“For thus says the LORD: When seventy years are completed for Babylon, I will visit you, and I will fulfill to you my promise and bring you back to this place. For I know the plans I have for you, declares the LORD, plans for welfare and not for evil, to give you a future and a hope. Then you will call upon me and come and pray to me, and I will hear you. You will seek me and find me, when you seek me with all your heart. I will be found by you, declares the LORD, and I will restore your fortunes and gather you from all the nations and all the places where I have driven you, declares the LORD, and I will bring you back to the place from which I sent you into exile.”
Jeremiah 29:10-14
Over the past two mornings, God has been impressing on my heart His faithfulness to His people. It was in the words of a minor prophet in the Old Testament, referencing the exile of the Israelites, that this began stirring in my heart.

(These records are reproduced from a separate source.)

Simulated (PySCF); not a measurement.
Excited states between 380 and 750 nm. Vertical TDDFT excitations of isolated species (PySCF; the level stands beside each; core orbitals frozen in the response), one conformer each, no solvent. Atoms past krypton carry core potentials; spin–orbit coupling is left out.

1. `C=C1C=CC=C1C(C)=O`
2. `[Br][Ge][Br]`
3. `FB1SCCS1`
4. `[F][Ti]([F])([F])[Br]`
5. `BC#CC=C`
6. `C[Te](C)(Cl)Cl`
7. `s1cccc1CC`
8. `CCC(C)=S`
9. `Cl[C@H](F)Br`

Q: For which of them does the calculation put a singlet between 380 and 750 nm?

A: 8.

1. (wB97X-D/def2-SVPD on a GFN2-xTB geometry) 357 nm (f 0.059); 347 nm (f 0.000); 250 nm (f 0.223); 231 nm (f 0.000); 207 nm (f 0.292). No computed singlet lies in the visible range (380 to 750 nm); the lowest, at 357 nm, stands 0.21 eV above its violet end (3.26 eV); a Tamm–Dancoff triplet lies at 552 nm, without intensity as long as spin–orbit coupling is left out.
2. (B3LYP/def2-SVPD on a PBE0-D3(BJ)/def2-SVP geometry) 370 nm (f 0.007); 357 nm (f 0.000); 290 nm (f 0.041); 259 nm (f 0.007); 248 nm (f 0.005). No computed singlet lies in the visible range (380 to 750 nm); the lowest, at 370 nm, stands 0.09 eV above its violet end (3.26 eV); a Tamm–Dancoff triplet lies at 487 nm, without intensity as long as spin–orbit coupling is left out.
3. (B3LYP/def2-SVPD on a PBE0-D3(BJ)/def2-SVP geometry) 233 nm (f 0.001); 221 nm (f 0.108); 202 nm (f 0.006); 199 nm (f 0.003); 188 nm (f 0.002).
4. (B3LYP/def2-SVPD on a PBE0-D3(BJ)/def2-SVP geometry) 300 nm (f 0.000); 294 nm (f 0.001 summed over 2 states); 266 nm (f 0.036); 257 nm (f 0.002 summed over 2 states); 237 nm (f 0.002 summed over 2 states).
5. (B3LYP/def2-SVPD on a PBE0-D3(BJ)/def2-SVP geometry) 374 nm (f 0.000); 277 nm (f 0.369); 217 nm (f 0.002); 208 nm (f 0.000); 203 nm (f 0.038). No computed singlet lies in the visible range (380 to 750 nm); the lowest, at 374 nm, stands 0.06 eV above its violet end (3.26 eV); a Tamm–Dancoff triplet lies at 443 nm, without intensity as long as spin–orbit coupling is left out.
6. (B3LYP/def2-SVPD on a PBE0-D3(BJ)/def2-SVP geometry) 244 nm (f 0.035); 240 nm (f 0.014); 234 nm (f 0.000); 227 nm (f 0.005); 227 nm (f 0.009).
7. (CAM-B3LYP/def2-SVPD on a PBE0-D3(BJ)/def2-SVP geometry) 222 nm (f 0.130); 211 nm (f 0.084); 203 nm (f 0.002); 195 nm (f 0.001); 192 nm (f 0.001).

God’s people had broken His covenant, worshiping other gods and ignoring His Law. Yet God did not simply remove His hand and cast them out of His presence and favor forever. He preserved for Himself a remnant, individuals among His people who would serve Him, those He would bring back to their land and the city in which He has chosen to place His name.
In the midst of prophecies telling of Jerusalem’s destruction and the people’s exile, detailing their generations of flagrant disobedience and rebellion, we find an undercurrent of hope. Promises to restore, to heal, to bring back, to forgive.
“Your pain is incurable because your guilt is great, because your sins are flagrant, I have done these things to you…
Those who plunder you shall be plundered, and all who prey on you I will make a prey.
For I will restore health to you, and your wounds I will heal, declares the LORD.”
Jeremiah 30:15-17
“I will heal their apostasy; I will love them freely, for my anger has turned from them. I will be like the dew to Israel; he shall blossom like the lily; he shall take root like the trees of Lebanon…They shall return and dwell beneath my shadow; they shall flourish like the grain; they shall blossom like the vine; their fame shall be like the wine of Lebanon.”
Hosea 14:4-7
“In that day I will raise up the booth of David that is fallen and repair its breaches, and raise up its ruins, and rebuild it as in the days of old…I will restore the fortunes of my people Israel, and they shall rebuild the ruined cities and inhabit them; they shall plant vineyards and drink their wine, and they shall make gardens and eat their fruit.”
Amos 9:11,14
“I will restore the fortunes of Judah and the fortunes of Israel, and rebuild them as they were at first. I will cleanse them from all the guilt of their sin against me, and I will forgive all the guilt of their sin and rebellion against me. And this city shall be to me a name of joy, a praise and a glory before all the nations of the earth who shall hear of all the good that I do for them. They shall fear and tremble because of all the good and all the prosperity I provide for it.”
Jeremiah 33:7-9
In these verses, we see the promises of God woven into words of a time of great trouble. In Hosea 2:15, the Lord declares that He will make the Valley of Achor, which means the Valley of Trouble, a door of hope. This is how powerful and faithful our God is. Trouble is not the end of our story. Hope is.
Whatever the apparent cause of our situation—poor decisions; consequences of others’ sin or our own; effects of this world marred by sickness, death, and pain—know that our God is ultimately in control of it all, none of it surprises Him, and He is being faithful in the midst of our trouble. It is the trouble itself which He is able to make into a door of hope for us. He will use this difficulty for our good, for our hope, and for His glory.
Our God will heal. He will restore. He will bring back. He will rebuild. He will strengthen. And He is perfecting us through it all, bolstering our faith in who He is and what He has said He will do.
“Though the fig tree should not blossom,
nor fruit be on the vines,
the produce of the olive fail
and the fields yield no food,
the flock be cut off from the fold
and there be no herd in the stalls,
yet I will rejoice in the LORD;
I will take joy in the God of my salvation.
GOD, the Lord, is my strength;
he makes my feet like the deer’s
he makes me tread on my high places.”